The federal government joined 17 state attorneys general in a lawsuit against online retailer Amazon for allegedly engaging in a monopoly that "uses a set of interlocking anticompetitive and unfair strategies to illegally maintain" its power.
The attorneys general of Connecticut, Delaware, Maine, Maryland, Massachusetts, Michigan, Minnesota, New Jersey, New Hampshire, New Mexico, Nevada, New York, Oklahoma, Oregon, Pennsylvania, Rhode Island and Wisconsin joined the lawsuit.
The lawsuit alleges that Amazon's current competitors are prevented from growing and new competitors are unable to emerge.
"By stifling competition on price, product selection, quality, and by preventing its current or future rivals from attracting a critical mass of shoppers and sellers, Amazon ensures that no current or future rival can threaten its dominance," the Federal Trade Commission said. "Amazon’s far-reaching schemes impact hundreds of billions of dollars in retail sales every year, touch hundreds of thousands of products sold by businesses big and small and affect over a hundred million shoppers."
Amazon has continued to report soaring revenues. In the second quarter of 2023, Amazon reported $134.4 billion in net sales, an 11% increase over the year before.
In 2022, the company reported $514 billion in net sales, a 9% increase compared to 2021. Prior to last year, Amazon's net sales grew by 18% in 2021 and 30% in 2020.
The complaint alleges that Amazon punishes sellers that may sell their products for a lower price at other outlets by burying their products on the website. The complaint also alleges that sellers are conditioned to obtain Prime eligibility to use Amazon's costly fulfillment service.

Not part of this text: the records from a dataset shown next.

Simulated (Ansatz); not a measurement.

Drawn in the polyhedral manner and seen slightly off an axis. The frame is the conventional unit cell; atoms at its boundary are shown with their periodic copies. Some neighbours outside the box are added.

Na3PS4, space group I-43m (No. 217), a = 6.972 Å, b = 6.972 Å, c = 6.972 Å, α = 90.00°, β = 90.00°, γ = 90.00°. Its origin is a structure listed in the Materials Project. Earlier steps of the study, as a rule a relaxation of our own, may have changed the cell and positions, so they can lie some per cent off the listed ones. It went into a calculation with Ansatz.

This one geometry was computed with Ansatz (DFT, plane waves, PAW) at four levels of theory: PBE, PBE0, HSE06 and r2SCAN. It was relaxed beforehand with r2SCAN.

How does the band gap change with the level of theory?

The FTC also says that Amazon charges sellers dependent on the website costly fees to have their items promoted on Amazon.
“We’re bringing this case because Amazon’s illegal conduct has stifled competition across a huge swath of the online economy. Amazon is a monopolist that uses its power to hike prices on American shoppers and charge sky-high fees on hundreds of thousands of online sellers,” said John Newman, deputy director of the FTC’s Bureau of Competition. “Seldom in the history of U.S. antitrust law has one case had the potential to do so much good for so many people.”
David Zapolsky, Amazon senior vice president of global public policy and general counsel, responded to the allegations.
"Today’s suit makes clear the FTC’s focus has radically departed from its mission of protecting consumers and competition," he said. "The practices the FTC is challenging have helped to spur competition and innovation across the retail industry, and have produced greater selection, lower prices, and faster delivery speeds for Amazon customers and greater opportunity for the many businesses that sell in Amazon’s store. If the FTC gets its way, the result would be fewer products to choose from, higher prices, slower deliveries for consumers, and reduced options for small businesses—the opposite of what antitrust law is designed to do. The lawsuit filed by the FTC today is wrong on the facts and the law, and we look forward to making that case in court."